Murdoch editors Brooks, Coulson had affair, hacking trial told

LONDON (Reuters) – Rebekah Brooks and Andy Coulson, two former editors of Rupert Murdoch’s now defunct News of the World tabloid, were having an affair at the time their reporters are accused of hacking into phones, a court heard on Thursday.

Prosecutor Andrew Edis said the intimacy of their relationship indicated each knew as much as the other about how their reporters were operating. Both have denied conspiring to hack into phones or making illegal payments to public officials.

“What Mr Coulson knew, Mrs Brooks knew too. What Mrs Brooks knew, Mr Coulson knew too,” Edis told the court. “That’s the point.”

Coulson went on to become the chief media spokesman for Prime Minister David Cameron while Brooks, a close confidante to Murdoch, went on to be chief executive of News International, the tycoon’s British newspaper group.

The revelation of the affair is likely to bring more embarrassment to Cameron, who has long been accused by critics of being too close to Murdoch’s News Corp media empire.

Murdoch owns The Sun and Times papers and 39 percent of pay-TV group BSkyB, which opponents say enables him to wield too much political influence in Britain.
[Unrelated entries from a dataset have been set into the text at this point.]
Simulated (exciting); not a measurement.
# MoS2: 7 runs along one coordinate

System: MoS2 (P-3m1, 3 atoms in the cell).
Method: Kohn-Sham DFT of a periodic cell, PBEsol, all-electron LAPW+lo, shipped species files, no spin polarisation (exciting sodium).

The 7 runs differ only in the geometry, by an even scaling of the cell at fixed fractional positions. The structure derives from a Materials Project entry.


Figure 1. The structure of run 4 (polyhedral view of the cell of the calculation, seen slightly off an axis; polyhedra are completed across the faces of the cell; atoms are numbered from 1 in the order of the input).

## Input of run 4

“Mrs Brooks and Mr Coulson are charged with conspiracy, and when people are charged with conspiracy the first question the jury have to answer is, how well did they know each other?” Edis said. “How much did they trust each other?”

The affair went on from 1998 to 2004, Edis told the jury at London’s Central Criminal Court.

Brooks and Coulson showed little reaction to the revelation as they sat side-by-side in the glass dock along with six other defendants, including Brooks’s husband Charlie, whom she married in 2009.

The prosecutor said the relationship was discovered after police found a document containing a 2004 letter on a computer at Brooks’s home. Brooks wrote the letter to Coulson after he tried to break off the relationship, Edis said.

“The fact is you are my very best friend, I tell you everything, I confide in you, I seek your advice, I love you, care about you, worry about you, we laugh and cry together,” the letter said, according to Edis who read it out to the jury of nine women and three men.

“In fact without our relationship in my life I am not sure I will cope.”

Edis told the jurors that it was not the affair in itself that was important to the prosecution’s case.

“It isn’t simply that there was an affair, it isn’t to do with whether they have sexual relations with one another, (it is to do with) how close were they … and they were very close,” he said.